Testing AWS GameDay with AWS Well-Architected Framework – Remediation

Editor’s note: This is the second in a two-part series about testing AWS GameDay. Read Part 1 >> Read Part 3 >>

By Ian Scofield, Juan Villa, and Mike Ruiz, Partner Solutions Architects at AWS

Build_border This is the second post in our series documenting a project to fix issues with the GameDay architecture by using tenets of the AWS Well-Architected Framework. See Part 1 of the series for an overview of the process, a description of the initial review, and a list of the critical findings identified by the review team.

In this post, we’ll cover the steps we took to fix the critical findings identified by the review team. In future posts, we will share our plans to refine our architecture through continuous improvement and collaboration with AWS solutions architects.

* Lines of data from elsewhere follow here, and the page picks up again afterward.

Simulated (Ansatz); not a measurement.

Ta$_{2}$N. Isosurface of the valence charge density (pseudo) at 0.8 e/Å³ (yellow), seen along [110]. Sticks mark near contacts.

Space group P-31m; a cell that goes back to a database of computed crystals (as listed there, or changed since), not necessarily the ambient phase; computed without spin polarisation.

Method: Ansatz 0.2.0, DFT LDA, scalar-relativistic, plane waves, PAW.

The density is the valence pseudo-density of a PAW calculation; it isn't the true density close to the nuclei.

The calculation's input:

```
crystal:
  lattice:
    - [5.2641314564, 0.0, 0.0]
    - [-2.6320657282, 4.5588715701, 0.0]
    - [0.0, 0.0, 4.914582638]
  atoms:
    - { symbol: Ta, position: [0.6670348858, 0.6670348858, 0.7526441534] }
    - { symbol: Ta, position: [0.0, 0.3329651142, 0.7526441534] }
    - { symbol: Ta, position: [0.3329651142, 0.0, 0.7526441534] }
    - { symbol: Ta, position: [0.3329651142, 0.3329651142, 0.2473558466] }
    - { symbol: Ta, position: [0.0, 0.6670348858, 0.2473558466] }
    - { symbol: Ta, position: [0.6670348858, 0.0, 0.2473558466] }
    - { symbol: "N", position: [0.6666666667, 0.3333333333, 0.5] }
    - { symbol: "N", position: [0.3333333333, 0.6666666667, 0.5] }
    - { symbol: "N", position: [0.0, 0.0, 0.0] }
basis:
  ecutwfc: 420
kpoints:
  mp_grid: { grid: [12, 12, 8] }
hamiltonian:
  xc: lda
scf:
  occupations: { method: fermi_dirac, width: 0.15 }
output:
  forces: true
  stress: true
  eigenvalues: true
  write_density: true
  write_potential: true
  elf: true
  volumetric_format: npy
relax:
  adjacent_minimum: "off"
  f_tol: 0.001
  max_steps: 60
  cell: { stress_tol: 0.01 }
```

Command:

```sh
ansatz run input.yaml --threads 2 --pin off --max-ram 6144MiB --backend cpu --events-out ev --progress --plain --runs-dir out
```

Learn more about AWS Gameday >>

Findings

As noted in Part 1 of the serires, the review team delivered a list of critical findings we needed to prioritize and fix immediately, as well as a list of non-critical ideas that we should consider addressing in our roadmap for the GameDay architecture.

Here were the critical items:

The legacy administrative scripts for GameDay use AWS access keys and secret access keys that are stored in plain text in an Amazon DynamoDB table.
The load generator is a single instance in a single Availability Zone (AZ) without any recovery options configured.
The disaster recovery (DR) plan is not clearly defined, and the recovery point objectives (RPO) and recovery time objectives (RTO) are not set. Also, the disaster recovery plan isn’t periodically tested against the RPO and RTO objectives.

The review team noted they would welcome a chance to review plans for remediation before implementation, so we set to work analyzing the deficiencies, documenting our plans, and making a rough estimate of the level of effort required to implement the fixes before making any changes.

Here is the high-level remediation plan we came up with to address the critical findings, in order of priority:

Implement the use of cross-account roles to eliminate the usage of access and secret keys.
A quick review of the code suggested that we should allocate one day to develop and test cross-account access, and another day to update the instructions and train staff on the new feature. Since this fix seemed relatively simple and provided both security and operational benefits, we decided to set it as the highest priority to be integrated into the new design.

For the load generator, move from a single instance to a container model that would allow for a clustered deployment.
This change was a little more complicated than the previous access key fix. We needed to modify our application to store state in DynamoDB instead of writing locally, and we needed to package our various applications and binaries into Docker containers. We planned to create an Amazon EC2 Container Service (Amazon ECS) task definition and service for each of these components, which would take care of the scheduling and task placement for us. Switching to DynamoDB and containers would enable us to move our hard-coded configuration to an Auto Scaling group launch configuration, remove all hard-coded values in favor of variables set at launch, and use AWS CloudFormation templates for the deployment mechanism.These changes would net considerable improvements and have little impact on the overall flow of the game, although we did have to update the load management tool and game setup scripts to use DynamoDB and the Auto Scaling group rather than a static configuration file.We allocated two weeks to develop and test these new features, and one week to update our documentation and train staff on the new operation.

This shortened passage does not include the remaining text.